District Attorney Thien Ho Focuses on HomelessnessOct 27, 2023 02:14PM ● By Patrick Editor
District Attorney Thien Ho stands in front of five Oakridge High School students who attended the October Rancho Cordova Luncheon. The students (all 17 years old) from left are: Josh Mulert, Nathan Enney, Wil Gunter, Brock Fowler, and Bryson Elliott. “The project was to go to a civic event,” said Fowler. “We found this one and thought it would be a great opportunity to learn about government and how some things work.” Photo by Margaret Snider
RANCHO CORDOVA, CA (MPG) - Newly elected Sacramento County District Attorney Thien Ho started his talk at the Rancho Cordova luncheon with a quotation from Winston Churchill. “You make a living by what you get, but you make a life by what you give.”

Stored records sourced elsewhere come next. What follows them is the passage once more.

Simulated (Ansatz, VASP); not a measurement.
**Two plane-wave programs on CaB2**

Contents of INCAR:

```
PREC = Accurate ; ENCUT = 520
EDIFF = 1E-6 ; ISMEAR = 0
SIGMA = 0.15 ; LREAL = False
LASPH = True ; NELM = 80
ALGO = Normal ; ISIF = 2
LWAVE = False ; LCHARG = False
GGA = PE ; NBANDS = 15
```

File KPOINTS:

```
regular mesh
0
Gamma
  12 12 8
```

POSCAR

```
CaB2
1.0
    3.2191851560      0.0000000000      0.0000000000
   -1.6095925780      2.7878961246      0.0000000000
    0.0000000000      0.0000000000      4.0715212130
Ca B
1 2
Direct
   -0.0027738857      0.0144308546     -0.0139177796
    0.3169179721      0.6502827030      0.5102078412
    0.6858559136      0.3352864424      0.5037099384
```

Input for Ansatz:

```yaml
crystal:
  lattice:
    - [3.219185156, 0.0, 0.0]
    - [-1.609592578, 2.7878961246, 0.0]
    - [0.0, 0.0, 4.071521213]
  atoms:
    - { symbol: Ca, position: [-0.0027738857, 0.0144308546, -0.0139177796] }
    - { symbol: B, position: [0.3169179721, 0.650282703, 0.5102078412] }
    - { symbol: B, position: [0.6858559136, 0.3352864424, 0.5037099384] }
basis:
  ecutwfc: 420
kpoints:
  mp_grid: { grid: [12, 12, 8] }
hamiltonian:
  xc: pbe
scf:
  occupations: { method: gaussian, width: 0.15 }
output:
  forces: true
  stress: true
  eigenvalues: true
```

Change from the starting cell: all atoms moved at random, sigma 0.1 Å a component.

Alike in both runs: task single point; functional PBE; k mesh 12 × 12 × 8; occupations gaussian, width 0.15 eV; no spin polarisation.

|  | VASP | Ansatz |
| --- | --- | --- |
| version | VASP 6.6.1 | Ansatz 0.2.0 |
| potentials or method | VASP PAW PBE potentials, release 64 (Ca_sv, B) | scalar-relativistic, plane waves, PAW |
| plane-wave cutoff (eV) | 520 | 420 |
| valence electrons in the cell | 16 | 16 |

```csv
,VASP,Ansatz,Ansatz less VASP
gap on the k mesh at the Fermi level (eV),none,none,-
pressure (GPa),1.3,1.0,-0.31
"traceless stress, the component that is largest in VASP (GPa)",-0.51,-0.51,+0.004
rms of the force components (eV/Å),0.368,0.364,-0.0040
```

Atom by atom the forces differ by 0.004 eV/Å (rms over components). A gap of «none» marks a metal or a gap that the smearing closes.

Ho has been a prosecutor for 22 years. “I became a prosecutor because I wanted to give back to the community,” Ho said.
Ho related the moving story of his family’s escape from communist persecution in Vietnam. Another 40 refugees accompanied them on a boat, which started out being nearly discovered by a military guard, which would have meant death. Afloat on the open sea for weeks, they ran out of gas, food, and water before being rescued by a merchant ship. A refugee camp became their home for six months.
“We were sponsored in this country by a local church over in Stockton . . .” Ho said. “Twenty years later, I was in law school . . . This country gave my family everything we could ever ask for.”
In talking about the homeless situation in Sacramento County, Ho focused on those unhoused for more than a year. “When we’re talking about the quantity of homeless, 8 out of 10 suffer from mental health and drug issues,” Ho said. Ho has asked the City to institute a daytime camping ban across the City, and to set up locations where people who are homeless can store their property during the day with centers where they can seek treatment.
Though he would not discuss
his lawsuit against the City of Sacramento, he did give a hypothetical
situation which helps to understand his point of view. Say a person owns a
piece of private property in the City of Sacramento and allows human
trafficking, drug use, and other crimes to occur there.
The City of Sacramento sends him a letter, saying, “You can’t let the garbage, the urine, the feces, the cockroaches, the open-air fires, be on your property,” Ho said. “You have to clean it up.” The City gives the person time to do it. “If he doesn’t, he gets another warning that he will be criminally prosecuted or civilly sued if he doesn’t act.
The City will send a questionnaire to people who live and work around that property, asking if there are consequences that affect the community. If so, it’s a public nuisance, which is a crime.
If the person still doesn’t act, the City will proceed to prosecute or sue him to get him to clean up his property. “That is the premise, the City does that to you and me,” Ho said. Ho flipped it by suing the City. “The City has an ordinance that camping is allowed around City Hall at night, but not in the daytime. “They instituted that . . . But they wouldn’t extend that same protection to the rest of the City.”
The D.A.’s office sent the community a survey regarding 16 encampments throughout the City. Within a matter of days, they received over 1,600 responses, with many being “disturbing and appalling.”
Ho wants to institute in Sacramento specific things to help alleviate the homeless crisis. For one, he would like to emulate the system the City of San Diego has for accounting for shelter beds.
In San Diego, every morning at a certain time, if you run a shelter, you have to follow a certain protocol. If you are getting money from either the City or the County in San Diego, you have to report on a computer system how many shelter beds are available at that given time.
“Why can’t we take that same principle and tie it to our nonprofits that are running these shelters?” Ho said. “Every morning at 7 a.m. they put that information in. That information is then available to the navigators, to the health care providers, to the advocates and to law enforcement.”
Another program is assembly member Kevin McCarty’s Prop 1360, passed by the legislature and signed by the governor. It is a pilot program in Yolo and Sacramento Counties. On certain nonviolent offenses, if the defense can show that the individual committed a nonviolent crime because of a drug addiction issue, “we put them in a soft lockdown facility, instead of going to jail,” Ho said. If they complete that program successfully the nonviolent charge is dismissed and expunged from the record.
The idea is to get them back on their feet, address the underlying issue of drugs . . . rather than have the revolving door again and again without any effect.” The County needs a location for the facility, and funding.
“So there are some ideas that we’re working on,” Ho said.